When astronomers say that something “shouldn’t exist,” it seems like the universe has a habit of taking it for a challenge. Black hole physicists calculated that there is a range of stars whose mass is so great that it would be impossible for them to form black holes at the end of their lives; instead they should violently explode in a “pair-instability supernova.”  That impossible mass range is between 55 and 130 solar masses, with one solar mass being the mass of our sun. Some physicists were so confident that a black hole this heavy could never exist, a a bet for a $100 dollar bottle of wine was made in 2017. Now it looks like someone might have to pay up, because the LIGO and Virgo gravitational wave detectors may have just detected one of these impossible black holes.

“May have,” because although the astrophysics community is awash in rumors of an impossible black hole, the people who have the data won’t confirm it. Natalie Wolchover, senior editor of Quanta magazine, writes:

Seven experts contacted by Quanta said they’d heard that among the 22 flurries of gravitational waves detected by LIGO and Virgo since April, one of the signals came from a collision involving a black hole of unanticipated heft — purportedly as heavy as 100 suns. LIGO/Virgo team members would neither confirm nor deny the rumored detection.
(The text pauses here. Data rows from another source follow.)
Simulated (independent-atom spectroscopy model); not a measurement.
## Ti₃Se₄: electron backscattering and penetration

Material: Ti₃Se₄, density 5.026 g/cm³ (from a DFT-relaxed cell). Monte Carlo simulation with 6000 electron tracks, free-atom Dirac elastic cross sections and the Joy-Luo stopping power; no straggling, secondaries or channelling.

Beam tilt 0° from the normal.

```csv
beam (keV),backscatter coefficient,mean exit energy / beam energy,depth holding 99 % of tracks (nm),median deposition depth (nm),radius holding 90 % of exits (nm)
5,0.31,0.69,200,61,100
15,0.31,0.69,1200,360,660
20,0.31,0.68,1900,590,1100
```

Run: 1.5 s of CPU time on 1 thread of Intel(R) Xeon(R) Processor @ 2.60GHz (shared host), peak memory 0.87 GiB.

I wouldn’t put it past a bunch of space-nerds to take a $100 bottle of wine so seriously. They did write up a contract, after all. But the lack of confirmation certainly has nothing to do with that; likely it’s that when you think you’ve detected something impossible you want to make sure you’ve gotten it right before putting your name on it.

So just how impossible is this black hole? When asked about how many black holes were predicted to exist in this mass range,  Stan Woosley, an astrophysicist at the University of California, Santa Cruz said:

“The prediction is no black holes, not even a few. But of course we know nature often finds a way.”

The “pair-instability mass gap” of black holes refers to the 55-130 solar mass range, where instead of forming black holes as they collapse, stars explode. As the stars collapse, their core grows so hot that light spontaneously converts to electron and positron pairs (which are oppositely charged versions of the same subatomic particle and thus destroy each other). This causes a runaway explosion that annihilates the star in a matter of seconds—a “pair-instability supernova.”

Black holes can theoretically also form at solar masses of above 130, as the immense gravity is so strong that not even a supernova can escape, but monstrous stars big enough to create one of those are exceedingly rare. We’re not going to talk about the million- and billion-solar-mass supermassive black holes that hold galaxies together at their centers. No one knows how those things happen.

But still, a black hole that measures 100 times the mass of our sun is pretty big; and the math that says it’s impossible  Yet there are always contrarians, and a few scientists predicted that there may be other means for a black hole in this mass range to form. This disagreement led to a bet being made at a 2017 meeting at the Aspen Center for Physics, stating that no black hole between 55 and 130 solar masses would be found in the first 100 signals detected by LIGO and Virgo. And while it hasn’t yet been confirmed, there’s still a valuable lesson here: if you bet that nature won’t do the seemingly impossible, you’ll probably have to pay up.